The Boeing B-17G Madras Maiden, 44-8543 CN 7943-DL and registered as N3701G, was built by Lockheed-Vega and accepted by the United States Army Air Force at Lockheed-Vega’s plant in Burbank California on October 17, 1944. She was one of 2,750 B-17s built by Lockheed-Vega in partnership with Boeing. 44-8543 was first assigned to the Flight Test Branch at Wright Field in Dayton, Ohio. She was modified to be a Pathfinder aircraft and as such was equipped with the H2X Mickey (AN/APS-15) bomb-through-overcast radar system in place of the ventral ball turret. Between 1944 and 1959 44-8543 spent its entire military career as a research and development aircraft. She is the sole remaining Pathfinder B-17. Posted by Ed Whisenant, enjoy the video of his flight aboard Madras Maiden.
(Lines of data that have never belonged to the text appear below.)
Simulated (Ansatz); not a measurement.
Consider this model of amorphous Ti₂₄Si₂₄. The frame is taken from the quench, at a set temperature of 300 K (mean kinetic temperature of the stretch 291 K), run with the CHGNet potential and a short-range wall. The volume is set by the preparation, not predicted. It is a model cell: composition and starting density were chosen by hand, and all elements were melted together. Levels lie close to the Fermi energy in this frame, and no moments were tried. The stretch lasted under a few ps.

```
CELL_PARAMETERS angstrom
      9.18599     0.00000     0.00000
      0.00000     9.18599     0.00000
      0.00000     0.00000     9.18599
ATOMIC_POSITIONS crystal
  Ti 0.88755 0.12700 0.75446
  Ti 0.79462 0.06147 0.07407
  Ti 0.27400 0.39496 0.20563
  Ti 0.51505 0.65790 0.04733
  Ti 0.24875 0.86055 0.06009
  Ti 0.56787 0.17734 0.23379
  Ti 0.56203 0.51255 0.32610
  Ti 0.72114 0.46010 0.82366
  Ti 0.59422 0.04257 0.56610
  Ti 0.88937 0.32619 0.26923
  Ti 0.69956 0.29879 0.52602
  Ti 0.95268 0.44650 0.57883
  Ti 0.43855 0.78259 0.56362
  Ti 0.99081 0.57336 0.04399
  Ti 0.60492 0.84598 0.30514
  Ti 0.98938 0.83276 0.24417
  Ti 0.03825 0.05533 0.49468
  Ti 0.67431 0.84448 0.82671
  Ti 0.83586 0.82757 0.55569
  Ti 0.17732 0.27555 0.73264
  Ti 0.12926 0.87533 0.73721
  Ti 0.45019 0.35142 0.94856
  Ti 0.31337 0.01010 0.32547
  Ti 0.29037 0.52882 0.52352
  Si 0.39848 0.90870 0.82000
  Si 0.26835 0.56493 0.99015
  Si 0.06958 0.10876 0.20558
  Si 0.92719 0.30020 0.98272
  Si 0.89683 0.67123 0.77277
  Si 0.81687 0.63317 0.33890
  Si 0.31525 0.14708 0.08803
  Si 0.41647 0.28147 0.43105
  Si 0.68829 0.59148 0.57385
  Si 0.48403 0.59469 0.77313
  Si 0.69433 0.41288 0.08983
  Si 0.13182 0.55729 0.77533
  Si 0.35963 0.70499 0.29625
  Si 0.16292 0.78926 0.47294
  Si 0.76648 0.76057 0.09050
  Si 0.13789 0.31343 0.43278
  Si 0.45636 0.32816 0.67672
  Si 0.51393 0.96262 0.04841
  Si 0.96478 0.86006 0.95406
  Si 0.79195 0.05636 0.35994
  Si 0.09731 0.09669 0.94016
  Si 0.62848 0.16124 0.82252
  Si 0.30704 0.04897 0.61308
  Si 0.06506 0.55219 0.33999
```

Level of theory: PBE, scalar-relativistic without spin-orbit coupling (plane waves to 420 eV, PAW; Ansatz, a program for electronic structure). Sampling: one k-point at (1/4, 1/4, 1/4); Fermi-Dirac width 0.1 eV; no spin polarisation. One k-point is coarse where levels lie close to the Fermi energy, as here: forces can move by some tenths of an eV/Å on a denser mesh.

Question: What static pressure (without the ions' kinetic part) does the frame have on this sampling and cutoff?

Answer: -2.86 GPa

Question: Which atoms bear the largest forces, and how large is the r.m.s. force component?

As a military aircraft 44-8543 spent most of her time based in Ohio doing weather research and testing as well as being loaned out for other long-term test programs. Flown to the boneyard at Davis Monthan Air Force Base (AFB) in 1959, she was declared surplus the same year.
Purchased for the value price of $5,026 from the Air Force in August 1959, 44-8543 was registered as N3701G in 1960 (a value of about $42,000 in today’s dollars). She began a career unremarkable for B-17s flying during the 1960s, hauling produce between Florida and the Caribbean and doing what she could to eradicate fire ants as an aerial sprayer in Alabama. She was damaged in 1976 and sold three years later. Restored by the Vintage Flying Museum in Dallas and the Military Aviation Museum in Virginia Beach to her original military configuration and perfected by the Tillamook Air Museum in Oregon. Previously flown as Chuckie for several years, 44-8543 now wears the colors of the 381st Bomb Group.